Last updated: May 3rd, 2017 at 09:58 pm
There seems to have been a change in the general attitude of traders in the past week or so. Previously we were seeing questionable economic data being taken as a negative, whereas now it seems to be a positive for the markets. The continued rally in the oil price is certainly helping to enforce this glass half full mentality but also the improving US economic data, and there is certainly more of a positive outlook amongst market participants lately. The ISM Manufacturing data is a case in point. The data picked up off its lows yesterday and beat expectations, but at 49.5 is still a number in contraction territory, just not as bad as had been feared. Whether this should justify a Wall Street rally of 2.4% on the S&P 500 is debatable however the outlook is now certainly more positive than it had been just a couple of weeks ago. Asian markets have followed suit with a huge rally too, with the Nikkei 225 closing 4.1% higher, this coming despite the People’s Bank of China setting the mid-point for the yuan weaker again (something which has tended to be a drag on sentiment). European equity markets are also strong again today.
In forex the outlook is more circumspect with a mixed outlook for the dollar. The gains made against the euro and the yen are offset by a stronger sterling and Aussie. The Aussie gains of around 0.5% are coming as Australian GDP was much better than expected at 3.0% for the Year on Year data. Gold is trading over $5 lower as yesterday’s slide continues, whilst the oil price is a touch mixed.
Traders will be on the lookout for the ADP employment change at 1315GMT which is expected to show a slight dip to 190,000 from 205,000 last month. The UK construction PMI at 0930GMT is expected to show 55.5 (although construction is only a small component of the UK economy). The EIA weekly crude oil stocks at 1530GMT is expected to show another inventory build of 3.5m barrels (similar to last week).

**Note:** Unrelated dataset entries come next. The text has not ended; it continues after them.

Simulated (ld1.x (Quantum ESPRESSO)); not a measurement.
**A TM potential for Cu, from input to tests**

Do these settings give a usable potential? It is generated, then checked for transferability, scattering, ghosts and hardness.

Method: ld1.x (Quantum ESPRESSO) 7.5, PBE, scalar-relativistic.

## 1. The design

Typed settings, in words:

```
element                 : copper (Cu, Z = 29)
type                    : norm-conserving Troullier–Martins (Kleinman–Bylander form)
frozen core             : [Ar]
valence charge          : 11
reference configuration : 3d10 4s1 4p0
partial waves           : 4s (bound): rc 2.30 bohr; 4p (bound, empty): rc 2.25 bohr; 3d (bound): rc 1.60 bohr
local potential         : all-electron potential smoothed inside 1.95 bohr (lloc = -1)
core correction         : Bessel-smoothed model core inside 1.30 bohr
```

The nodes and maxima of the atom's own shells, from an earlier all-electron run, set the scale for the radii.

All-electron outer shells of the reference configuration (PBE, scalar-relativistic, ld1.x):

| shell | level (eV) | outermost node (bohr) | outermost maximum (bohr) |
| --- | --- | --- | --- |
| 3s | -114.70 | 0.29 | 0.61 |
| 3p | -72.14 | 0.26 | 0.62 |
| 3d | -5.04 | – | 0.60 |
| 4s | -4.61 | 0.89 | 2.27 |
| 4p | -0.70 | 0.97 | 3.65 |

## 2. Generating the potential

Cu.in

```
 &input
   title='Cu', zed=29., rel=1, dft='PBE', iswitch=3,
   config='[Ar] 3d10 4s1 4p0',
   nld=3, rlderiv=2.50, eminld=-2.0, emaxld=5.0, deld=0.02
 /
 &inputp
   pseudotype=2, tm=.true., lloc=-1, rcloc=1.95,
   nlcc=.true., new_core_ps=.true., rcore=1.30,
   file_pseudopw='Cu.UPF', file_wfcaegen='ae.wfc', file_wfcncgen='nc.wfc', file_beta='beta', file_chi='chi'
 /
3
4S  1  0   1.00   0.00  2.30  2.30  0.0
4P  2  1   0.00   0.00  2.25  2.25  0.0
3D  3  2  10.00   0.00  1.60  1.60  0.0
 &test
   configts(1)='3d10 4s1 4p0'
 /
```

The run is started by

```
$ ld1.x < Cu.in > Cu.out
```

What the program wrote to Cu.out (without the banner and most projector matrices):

The bulls continue to fight back. Having used the old 76.4% Fibonacci retracement of 8355/12390 as the basis of support on Monday, the bulls have used this as a platform for a burst back above the resistance around 9600. Interestingly this now re-opens the 61.8% Fibonacci retracement at 9897 and the resistance of the January rebound high at 9905. The encouragement is also driven by the RSI which yesterday closed at its highest level since early December (the point of when the big sell off really kicked in. Additionally, the MACD lines are accelerating higher and the Stochastics are also in strong configuration. The hourly chart shows a breakout support now at 9580 which is also an old pivot line from late January, whilst yesterday’s closing high at 9719 is also supportive this morning as the DAX has again opened in a positive vein. Near term resistance comes in at 9760 and 9827 prior to the key test of the Fib level. Buying into weakness seems to be working for the DAX now.
The euro continues to fall towards what is increasingly likely to be a test of the support band around $1.0800. All the momentum indicators are corrective but with the RSI consolidating a position at a three month low and the Stochastics firmly in bearish territory the downside pressure remains. Yesterday’s candle showed less intensity to the selling, with only minor losses recorded on the day, however there is so much bearish momentum that I do not see this to be the beginning of a recovery and fully expect today’s move to continue lower., or in the least any rally seen as a chance to sell. The hourly chart simply looks to be unwinding to help renew downside potential. There is initial resistance in the $1.0890/$1.0910 band and then at $1.0960. Yesterday’s low at $1.0830 is marginally supportive but expect $1.0800 to come under pressure, with a breach opening $1.0710.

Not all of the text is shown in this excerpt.